Stuff The Internet Says On Scalability For April 19, 2013
Hey, it's HighScalability time:
(Ukrainian daredevil scaling buildings)
- Two Trillion Objects, 1.1 Million Requests / Second: S3; 1.4TB/s: Titan supercomputer has world’s fastest storage; four billion hours: Netflix streaming in last 3 months; $1.2B: Google's Q1 infrastructure spend
- Quotable Quotes:
- Google: We'll track EVERY task on EVERY data center server
- Stacey Higginbotham: All in all in the last five years the world has gained 54 Tbps of new capacity.
- @seveas: Scalability 103: Hardware sucks. Software sucks. Everything *will* break, prepare for failure of any component of your system.

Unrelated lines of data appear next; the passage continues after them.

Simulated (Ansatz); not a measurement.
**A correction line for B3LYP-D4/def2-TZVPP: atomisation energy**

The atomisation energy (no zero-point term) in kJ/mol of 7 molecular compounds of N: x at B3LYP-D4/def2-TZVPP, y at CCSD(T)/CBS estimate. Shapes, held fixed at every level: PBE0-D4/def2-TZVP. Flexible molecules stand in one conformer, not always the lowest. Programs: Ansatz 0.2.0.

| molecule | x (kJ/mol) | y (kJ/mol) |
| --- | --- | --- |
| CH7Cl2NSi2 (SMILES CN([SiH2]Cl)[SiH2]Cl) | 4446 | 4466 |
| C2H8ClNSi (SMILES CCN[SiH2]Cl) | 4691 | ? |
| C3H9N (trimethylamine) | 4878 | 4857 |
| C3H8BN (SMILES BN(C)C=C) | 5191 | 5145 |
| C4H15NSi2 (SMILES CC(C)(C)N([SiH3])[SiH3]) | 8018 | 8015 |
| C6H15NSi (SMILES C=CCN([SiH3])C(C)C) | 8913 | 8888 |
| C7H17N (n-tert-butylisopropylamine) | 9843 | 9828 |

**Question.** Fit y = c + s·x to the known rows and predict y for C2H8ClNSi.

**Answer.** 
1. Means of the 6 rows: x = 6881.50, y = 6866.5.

- bloodredsun: The long and short of it is that Cassandra is a fantastic system for write heavy situations. What it is not good at are read heavy situations where deterministic low latency is required, which is pretty much what the pinterest guys were dealing with.
- @viktorklang: "The e-mail message could not be delivered because the user's mailfolder is full." <-- EMAIL HAS BACKPRESSURE OMG
- Interesting Behind the Scenes: Airbnb Neighborhoods. Includes a description of their work flow and a detailed breakdown of their stack: Rails, PostgreSQL/PostGIS, Memcached, CoffeeScript, Sass, jQuery, Handlebars, Backbone, Underscore, Sinatra, Clojure, Java, Hadoop, Cascalog. Highlight: "You don't need a database, you need a [expletive deleted] cache" So that's what we did, we traded our database for a cache.
- Curious about Curiosity's FSW Architecture? Then this is the video for you. Extreme for most applications, but still a lot of lessons to learn about structure and reliability.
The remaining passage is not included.